So who else found their week totally messed with?



I LOVE online grocery shopping 

I know many of us still prefer to cruise the aisles old-school, but I am an online supermarket shopping convert.

I’ve perfected it so it only takes me 15 minutes to do. Seriously, just 15 minutes.

I reorder some of the same stuff from a previous order. 

I chose a fruit and veg box, instead of spending ages picking and choosing produce. 

I am speedy as I click, checking the fridge and pantry as I go for what we need.

Heck, I even meal plan too, adding ingredients to my order so I have everything I need while keeping a notepad doc open with what we are eating each night.

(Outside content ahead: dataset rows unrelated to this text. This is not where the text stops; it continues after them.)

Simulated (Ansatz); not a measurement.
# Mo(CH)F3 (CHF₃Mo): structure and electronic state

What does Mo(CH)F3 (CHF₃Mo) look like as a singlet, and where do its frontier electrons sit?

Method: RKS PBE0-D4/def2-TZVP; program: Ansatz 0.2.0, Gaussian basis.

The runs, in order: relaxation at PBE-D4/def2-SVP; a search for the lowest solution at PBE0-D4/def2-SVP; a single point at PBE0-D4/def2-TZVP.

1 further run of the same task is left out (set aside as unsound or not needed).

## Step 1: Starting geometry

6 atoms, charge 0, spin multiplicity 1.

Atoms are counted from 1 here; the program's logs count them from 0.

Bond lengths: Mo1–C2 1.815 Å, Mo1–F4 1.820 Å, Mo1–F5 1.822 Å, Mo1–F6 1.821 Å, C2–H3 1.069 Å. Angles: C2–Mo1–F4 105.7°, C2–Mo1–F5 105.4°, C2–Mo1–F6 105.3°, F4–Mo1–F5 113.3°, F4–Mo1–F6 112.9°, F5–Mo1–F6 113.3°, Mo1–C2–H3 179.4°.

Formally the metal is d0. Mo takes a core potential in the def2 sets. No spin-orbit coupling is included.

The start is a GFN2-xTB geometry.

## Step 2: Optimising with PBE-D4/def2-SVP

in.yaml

And I am frugal – I order by ‘lowest unit price’ to save $. And I do!

As such, I was a bit devo when the Coles site told me it was down due to maintenance last Sunday when I went to do my shopping.

Now, the obvious thing to do when I couldn’t do my shopping the usual way was to simply dash down to our local supermarket, but I didn’t.

I was holding out hope.

“It will be fixed soon, no point wasting an hour or so and fighting with my kids over why they can’t have Neapolitan ice cream and a KitKat at the checkout,” I told myself.

So I texted my hubby to bring home milk and bread after work, and I waited.

And waited.

mum and baby sitting on floor with laptop computer

I didn’t cheat on my supermarket

While I could have signed up to Woolworths online if I didn’t want to physically do the shopping I didn’t.

I didn’t because I know damn well how painful that first online shop is. It takes ages as you register and have to start your order from scratch because there are no previous ones to copy from.

That, and you have to get your head around a new ‘system’. Everyone hates a ‘new system’.

stressed mum and baby in kitchen

But then life went to shit

As we got down to our last carrot and we ate from the pantry for dinner (tinned soup and baked beans), on the third day of the outage, I realised I was going to have to give in and go old-school shopping.

I would have to go TO the shops. Sigh.

I didn’t have lunch box supplies to get through the rest of the school week.

We’d run out of laundry powder so I couldn’t wash the clothes (I sent my kid to school in a dirty uniform one day).

We needed a new light globe as the one in the bathroom had blown and we were brushing our teeth in the dark. 

We’d run out of the mixed nuts my husband snacks on when he gets home from work famished (why he doesn’t eat an apple walking to the bus stop beats me).

He was sulking that there was “nothing to eat”. But I was just pissed off that the well-oiled online grocery shopping machine I’d set up to help our household run smoothly, had let me down. 

So I went to ALDI

The next day, with my three-year-old’s chubby legs happily kicking from the trolley seat, I manually tossed all the fruits, veg and groceries we’d ran out of into my trolley. I smiled remembering the simple joy of doing a shop with just one kid (the other was at school).

That was until we hit the middle aisle, which is always my weakness.

Although I do the weekly shop online, I find myself in ALDI about once a month for their random special buys. And cheap nappies, which I stock up on.

So before I could say, “Aldi is saving us money,” I’d added a fake plant and bath toy to my trolley and was also contemplating a new set of towels when I snapped to.

As I chucked the flying groceries that had just been scanned into the trolley, I longed for the days when I simply pulled up to the Coles click and collect car spot and some nice person brought my shopping down to me. 

I have a system. And it’s a good one.

Please, oh, please don’t mess with my system, Coles.